A silent auction is held during the course of the evening, and monetary donations can be attached to a “giving tree” in the room. All funds go to the charities, and each year, approximately $40,000 is raised at the event.

The May 3 Princess Ball will support Family & Children’s Aid in Danbury, Healing Hearts Bereavement Center in Danbury, and The Molly Ann Tango Memorial Foundation.

Adding to the beauty of the evening, each father presents his daughter with a sterling silver bracelet during a special ceremony at dinnertime. Each year, previous attendees receive an exclusive Princess Ball silver charm to add to the bracelet.

“Then,” said Ms Joyce, “when she outgrows the ball, she will have a beautiful memory of this time with her father.”

Each girl also receives a Princess Memory Book for autographs collected during the ball, and in which “love notes,” submitted by parents and siblings are printed.

“I definitely see [the Northern Fairfield Princess Ball] continuing over the years, and would love to see it grow larger, and eventually grow to include girls up to grade 8,” said Ms Naughton.
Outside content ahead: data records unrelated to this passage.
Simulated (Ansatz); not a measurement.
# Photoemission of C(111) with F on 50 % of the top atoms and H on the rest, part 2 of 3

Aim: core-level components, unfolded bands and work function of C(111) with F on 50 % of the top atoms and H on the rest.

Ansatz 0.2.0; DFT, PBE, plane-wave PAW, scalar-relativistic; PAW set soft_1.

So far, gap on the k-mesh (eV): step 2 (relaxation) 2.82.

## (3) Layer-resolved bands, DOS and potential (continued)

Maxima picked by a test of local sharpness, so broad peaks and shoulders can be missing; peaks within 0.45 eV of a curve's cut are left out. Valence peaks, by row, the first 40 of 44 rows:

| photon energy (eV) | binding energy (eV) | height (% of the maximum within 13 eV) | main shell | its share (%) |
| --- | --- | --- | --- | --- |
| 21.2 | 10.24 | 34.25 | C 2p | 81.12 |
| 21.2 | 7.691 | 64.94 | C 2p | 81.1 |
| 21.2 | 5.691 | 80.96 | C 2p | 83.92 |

“There is such a need for girls to spend quality time with their fathers, and learn why charity and giving back to the community is so important,” she said. “[The Princess Ball event] helps girls learn at a young age that we are all together in this world and need to help one another. The ball is just another outlet to do so, and the girls see that they can make a difference,” Ms Naughton said.